NASA’s Psyche mission launched on October 13, 2023, with the goal of exploring what could be the ancient planet’s exposed metallic core. NASA’s Deep Space Optical Communications (DSOC) demonstration will test the use of lasers to transmit and receive more data from distant spacecraft than is possible with radio waves currently used.
Using a narrow laser beam to communicate with a spacecraft 300 million kilometers away is a challenge on both the interplanetary and quantum scales. However, if successful, the DSOC demonstration could open up a whole new world of possibilities for future deep space missions.
“Fiber optic technology on Earth has enabled incredible data transfer rates for applications such as the Internet,” says Clemens Hees, head of optical technology at ESA’s (European Space Agency) European Space Operations Center in Darmstadt, Germany. “However, data transmission from spacecraft over interplanetary distances is still limited to the use of radio waves.”
“We have already shown that optical communications can provide much higher data rates for Earth observation satellites and telecommunications satellites in low Earth orbits. But to use it at long distances in space, we need powerful, high-precision lasers and ultra-sensitive single-photon detectors, which simply do not yet exist with the required characteristics.”
Using pulses of light at a higher frequency than radio waves, optical communications can transmit more data in a given period of time. This higher data rate could allow future deep space missions at certain distances from Earth to use more sophisticated scientific instruments and return significantly more data than is currently possible.
However, testing new technology on a deep space mission, where every kilogram of payload must be carefully selected, is a rare opportunity. NASA’s DSOC is the first chance to build confidence in deep space optical communications and improve its readiness for use in space missions. ESA and NASA have a long-standing partnership in deep space communications and interoperability.
This collaboration allows ESA spacecraft to communicate with NASA ground stations and NASA missions to communicate with ESA Estrack stations, similar to how European mobile phones are compatible with cellular networks in the US and vice versa. This cross-compatible system enables seamless communications over vast interplanetary distances and symbolizes strong international cooperation in space exploration.

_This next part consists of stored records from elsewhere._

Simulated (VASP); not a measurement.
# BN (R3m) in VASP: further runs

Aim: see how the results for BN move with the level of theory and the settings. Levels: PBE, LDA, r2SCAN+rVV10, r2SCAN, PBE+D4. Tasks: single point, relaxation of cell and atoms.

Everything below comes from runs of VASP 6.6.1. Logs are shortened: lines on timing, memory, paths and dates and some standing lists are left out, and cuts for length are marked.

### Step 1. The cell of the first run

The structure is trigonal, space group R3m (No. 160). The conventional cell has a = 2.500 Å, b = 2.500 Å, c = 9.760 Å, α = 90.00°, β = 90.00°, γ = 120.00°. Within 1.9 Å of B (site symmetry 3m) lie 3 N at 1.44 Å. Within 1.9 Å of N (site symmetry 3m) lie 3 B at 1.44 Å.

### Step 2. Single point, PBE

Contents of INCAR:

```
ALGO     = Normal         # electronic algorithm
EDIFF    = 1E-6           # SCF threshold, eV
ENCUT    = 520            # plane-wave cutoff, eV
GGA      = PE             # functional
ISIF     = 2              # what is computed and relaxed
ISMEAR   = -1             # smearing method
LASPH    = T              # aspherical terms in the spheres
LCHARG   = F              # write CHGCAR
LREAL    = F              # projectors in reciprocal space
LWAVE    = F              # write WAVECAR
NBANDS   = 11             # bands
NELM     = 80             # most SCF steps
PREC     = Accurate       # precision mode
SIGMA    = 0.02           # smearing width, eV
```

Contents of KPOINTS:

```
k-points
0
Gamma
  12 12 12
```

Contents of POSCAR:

Both agencies are developing their own ground infrastructure to communicate with DSOC. This ground infrastructure must be built at high altitudes to avoid as much influence as possible from the Earth’s atmosphere and cloud cover. For example, NASA’s facility is located in the mountainous regions of California, which allows for clean atmospheric conditions there. ESA operates the 2.3-metre Aristarchus telescope located at 2,340m at the Chelmos Observatory in Greece.
Both observatories are owned and operated by the Institute of Astronomy and Astrophysics, Space Applications and Remote Sensing (IAASARS) of the National Observatory of Athens, a key partner in this demonstration of DSOC, the longest optical link ever carried out in Europe. ESA’s ground-based laser receiver for deep space communications will be a complex receiving unit known as an “optical bench”. This receiver will be securely mounted on the back of the Aristarchus telescope.
“The receiver’s detector must be very sensitive to detect individual quantum particles of light—photons—from the DSOC sent over hundreds of millions of kilometers,” says Sinda Mezhri, lead optical engineer for ESA’s ground-based laser receiver system. “To detect individual photons, the detector must be superconducting, meaning it can conduct electricity without any resistance. To do this, the receiver detector will be cooled to -272.15 degrees Celsius (1 Kelvin). Absorption of a photon disrupts the superconducting state of the detector, creating a measurable electrical pulse.”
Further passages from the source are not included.